Hakuin's commentary on the Hannya Shingyoo, which he entitled Dokugo (i.e., "poisonous words of") Hannya Shingyoo, is a case in point. The shock-value of this wry humor, on the surface sacrilegious, is its own justification as a device for awakening the reader to the dangers inherent in a mere intellectual and doctrinal appropriation of any religious teaching: that it may be substituted for the reality toward which it points, like the mistaking of the

pointing finger for the moon. [26] This, in Ummon's blunter way of putting it, would simply be to "swallow the saliva of other people, and succeed in memorizing and accumulating heaps and loads of curios and antiques." [27] The choice however, between a more physical form of abruptness and surprise and a more humorous form, at least in the greater flexibility of the earlier Zen tradition is a matter of accommodating the technique to the situation and individual involved. In full accord with the ancient practice of Indian and Asian spiritual masters of adjusting the approach to the specific personality and need of the individual, in some circumstances a more dramatic method might be required, and in others a more comic method.

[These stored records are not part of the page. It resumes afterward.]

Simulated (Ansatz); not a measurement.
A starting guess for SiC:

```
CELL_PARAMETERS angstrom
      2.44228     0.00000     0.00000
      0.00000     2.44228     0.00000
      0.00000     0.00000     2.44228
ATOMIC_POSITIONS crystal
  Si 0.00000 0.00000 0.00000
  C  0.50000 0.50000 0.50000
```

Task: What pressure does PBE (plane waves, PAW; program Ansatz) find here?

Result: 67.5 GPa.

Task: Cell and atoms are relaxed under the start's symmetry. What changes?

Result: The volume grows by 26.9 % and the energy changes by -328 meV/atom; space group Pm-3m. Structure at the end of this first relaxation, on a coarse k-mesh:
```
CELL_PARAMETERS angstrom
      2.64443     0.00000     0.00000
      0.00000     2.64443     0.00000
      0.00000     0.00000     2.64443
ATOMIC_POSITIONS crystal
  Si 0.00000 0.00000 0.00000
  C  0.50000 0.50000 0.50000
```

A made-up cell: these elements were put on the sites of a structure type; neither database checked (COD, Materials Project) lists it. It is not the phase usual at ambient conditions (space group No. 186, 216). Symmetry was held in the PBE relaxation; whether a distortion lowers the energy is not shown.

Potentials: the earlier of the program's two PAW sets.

ICONOCLASM AND THE FOLLY OF THE DESIRING SELF

There has probably never been a religious movement more sweepingly iconoclastic than Zen; idols of every sort are mercilessly smashed: scripture, doctrine, tradition, meritorious works, ritual, liturgy, ecclesiasticism, reason, self, prayer, gods, and even the Buddha. Much of the humor in Zen is therefore iconoclastic in character; before enlightenment and liberation can occur, all idols must be overturned or -- which is the same -- laughed out of existence. Anything is potentially an idol; therefore anything is a legitimate object of laughter. No aspect of one's existence is to be taken too seriously. This is precisely the function of humor; for to take things too seriously, however important and significant they might ordinarily seem, is to be dependent upon them and therefore to be caught in the wheel (the vicious circle) of attachment, desire, and anxiety. Beginning with the first Ch'an patriarch the comic/iconoclastic motif is central to Zen, as in the legend of Bodhidharma's response to the inquiry of Emperor Wu of Liang: "'Ever since the beginning of my reign I have built so many temples, copied so many sacred books, and supported so many monks and nuns; what do you think my merit might be?' 'No merit whatever, sire!' was Bodhidharma's reply." [28]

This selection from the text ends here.